And just like that, “Noda,” the diet soda addict’s salvation invented by The Pre-Nup’s Jen Finnerty, was born: a healthful, cola-flavored alternative to help soft drink junkies survive withdrawal. But sometimes we merely trade one addiction for another…

5 Addictions I cultivated while writing The Pre-Nup


Authors have a weird relationship with their characters (at least, I do!) I couldn’t write about a die-hard gym rat like Jen without feeling twinges of guilt over my own indolence. Thanks in large part to a desire to live up to a fictional character’s expectations, I dragged my lazy booty to the gym four times a week throughout the writing and revision of this novel. My resting pulse rate has never been lower. Jen Finnerty, I salute you!

Swanky online shopping sites

When your characters are well-heeled girls about town, they’ve got to dress the part. The right labels, the right silhouettes, the right colors. So I spent an inordinate amount of time browsing Neiman Marcus, Saks, and Bergdorf Goodman for virtual outfits and accessories. Would Ellie’s upper-crust mother-in-law prefer Jil Sander or St. John blazers? In the charity ball scene, should Jen wear a gold Zac Posen gown or a floral Oscar de la Renta? These are the poignant, soul-searching questions every author must ask herself.
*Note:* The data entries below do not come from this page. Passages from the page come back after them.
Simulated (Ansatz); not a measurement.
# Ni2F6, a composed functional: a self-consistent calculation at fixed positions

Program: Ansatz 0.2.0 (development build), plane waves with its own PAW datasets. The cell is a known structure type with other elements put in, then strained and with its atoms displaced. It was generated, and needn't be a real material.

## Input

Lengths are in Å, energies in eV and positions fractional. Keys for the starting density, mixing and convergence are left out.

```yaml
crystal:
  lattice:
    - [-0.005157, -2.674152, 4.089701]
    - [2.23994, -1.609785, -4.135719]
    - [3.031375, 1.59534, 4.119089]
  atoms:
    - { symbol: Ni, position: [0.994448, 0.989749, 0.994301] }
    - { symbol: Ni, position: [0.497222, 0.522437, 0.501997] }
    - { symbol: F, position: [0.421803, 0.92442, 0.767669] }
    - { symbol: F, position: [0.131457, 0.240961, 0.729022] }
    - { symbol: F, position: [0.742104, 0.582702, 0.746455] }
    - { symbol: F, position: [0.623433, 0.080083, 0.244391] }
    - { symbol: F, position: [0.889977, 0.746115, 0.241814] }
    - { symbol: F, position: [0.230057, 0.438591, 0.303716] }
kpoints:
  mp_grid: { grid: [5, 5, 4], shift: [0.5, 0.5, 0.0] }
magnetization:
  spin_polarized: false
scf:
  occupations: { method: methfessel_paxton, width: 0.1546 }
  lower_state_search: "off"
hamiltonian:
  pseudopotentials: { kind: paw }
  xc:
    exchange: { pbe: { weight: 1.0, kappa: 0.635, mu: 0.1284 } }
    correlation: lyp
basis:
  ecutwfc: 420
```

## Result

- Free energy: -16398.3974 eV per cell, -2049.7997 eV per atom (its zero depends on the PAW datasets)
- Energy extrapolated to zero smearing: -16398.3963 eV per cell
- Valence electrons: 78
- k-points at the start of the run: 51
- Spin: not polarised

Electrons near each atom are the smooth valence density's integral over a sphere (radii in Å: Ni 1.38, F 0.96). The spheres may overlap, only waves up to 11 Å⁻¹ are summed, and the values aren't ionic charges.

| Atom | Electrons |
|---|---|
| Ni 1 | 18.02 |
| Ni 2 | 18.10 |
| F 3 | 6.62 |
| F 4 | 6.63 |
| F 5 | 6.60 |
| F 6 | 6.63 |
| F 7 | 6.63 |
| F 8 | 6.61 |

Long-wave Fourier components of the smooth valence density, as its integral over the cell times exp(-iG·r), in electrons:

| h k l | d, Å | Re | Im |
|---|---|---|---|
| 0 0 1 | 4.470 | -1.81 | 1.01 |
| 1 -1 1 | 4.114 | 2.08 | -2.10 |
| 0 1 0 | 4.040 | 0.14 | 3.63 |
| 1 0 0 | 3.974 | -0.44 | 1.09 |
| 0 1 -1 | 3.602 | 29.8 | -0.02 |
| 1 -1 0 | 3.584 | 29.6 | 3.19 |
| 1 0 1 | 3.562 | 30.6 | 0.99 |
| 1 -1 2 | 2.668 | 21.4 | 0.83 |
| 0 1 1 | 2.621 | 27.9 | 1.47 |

I was fervently hoping that I might be able to “invest” in a Marc Jacobs bag or two and write it off in the name of “research,” but sadly, my accountant informed me that this was not to be. Just as well; Marc Jacobs bags were not meant for homes full of slobbery dogs with a penchant for counter-surfing.

That overwrought divorcee on YouTube

Have you seen it yet? The infamous video clips posted by Tricia Walsh-Smith, the spurned Manhattan socialite who got screwed in her pre-nup and took revenge by filming a rant about her husband’s, uh, shortcomings and uploading it for all the world to see? One of my friends sent me a link because she thought I might be interested, given the title of my book, and she was right. The viewing experience is…well, really, there are no words. Okay, maybe three words: sturm und drang. Definitely inspired me to ratchet up my characters’ conflicts a few more notches.

See’s chocolates

Which counteracted all the healthful benefits accrued from my gym visits. I would reward myself for meeting my daily page goal with See’s peanut butter patties and lemon/dark chocolate truffles. (Well, truthfully, sometimes before my daily page goal was met. What can I say? Sometimes, a girl needs to hit the hard stuff to get through revisions.)

The "borrowed" L. A. Kings t-shirt

When I’m on deadline, I get superstitious and imbue certain articles of clothing with mystical powers. For some reason, these items tend to be sports-related; when I was in college, I had to write all my term papers while wearing an ancient Chicago Bears shirt that used to belong to my grandfather.

In The Pre-Nup, Mara Stroebel and her fiancé Josh have a running joke that she swipes his shirts without permission because “they’re so much more comfortable” than anything she owns. My husband will be the first to tell you that this is a case of art imitating life—he lost his favorite Los Angeles Kings t-shirt to the cause. I tell him that his shirt had a higher calling and promise to give it back someday soon, but we both know I am lying. That Kings shirt is the new Chicago Bears shirt. It has good deadline juju. And it would look fantastic with a Marc Jacobs bag.